In 1988, the Center began working in consultative status with the Economic and Social Council of the United Nations (ECSOC). There, the Center’s representative Nancy Roof, Ph.D., created the UN Values Caucus to bring discussion of spiritual values to global issues. It sensitively challenged restrictions on the use of the language of religion and values in UN debate, and led to the formation of the UN Spiritual Caucus. Since their inception, these caucuses have raised the level of spiritual discourse and helped the UN honor the cultural values of people who are affected by its policies and actions. (Dr. Roof’s efforts have since become an independent 501c3 organization; click to visit their website).
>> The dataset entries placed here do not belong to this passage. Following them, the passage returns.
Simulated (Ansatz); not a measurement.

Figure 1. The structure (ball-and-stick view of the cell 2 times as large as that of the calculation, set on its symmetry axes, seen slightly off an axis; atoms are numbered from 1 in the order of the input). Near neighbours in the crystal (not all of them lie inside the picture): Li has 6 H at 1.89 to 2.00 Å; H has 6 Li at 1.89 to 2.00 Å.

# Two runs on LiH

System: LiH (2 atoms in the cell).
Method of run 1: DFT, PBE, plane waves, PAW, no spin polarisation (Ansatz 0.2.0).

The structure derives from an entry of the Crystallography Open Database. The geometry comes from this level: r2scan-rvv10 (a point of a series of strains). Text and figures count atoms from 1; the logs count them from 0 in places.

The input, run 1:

In 1992, with funding from Laurence Rockefeller, the Center formed the Program for Extraordinary Experience Research (PEER) to explore how people’s worldviews were affected by reported “alien encounters”. The “reality” of alien beings was secondary to PEER’s primary interest in how such experiences may lead to a sense of identification with the world as a whole rather than with a particular nation or group.
The findings of PEER underscored the organization’s belief that personal and societal growth result from life experiences that challenge our worldviews and, at the conclusion of the PEER program in 2002, the Center shifted its focus to helping individuals expand their understanding of the human experience in order to benefit all humankind.
The organization is now known as the John E. Mack Institute.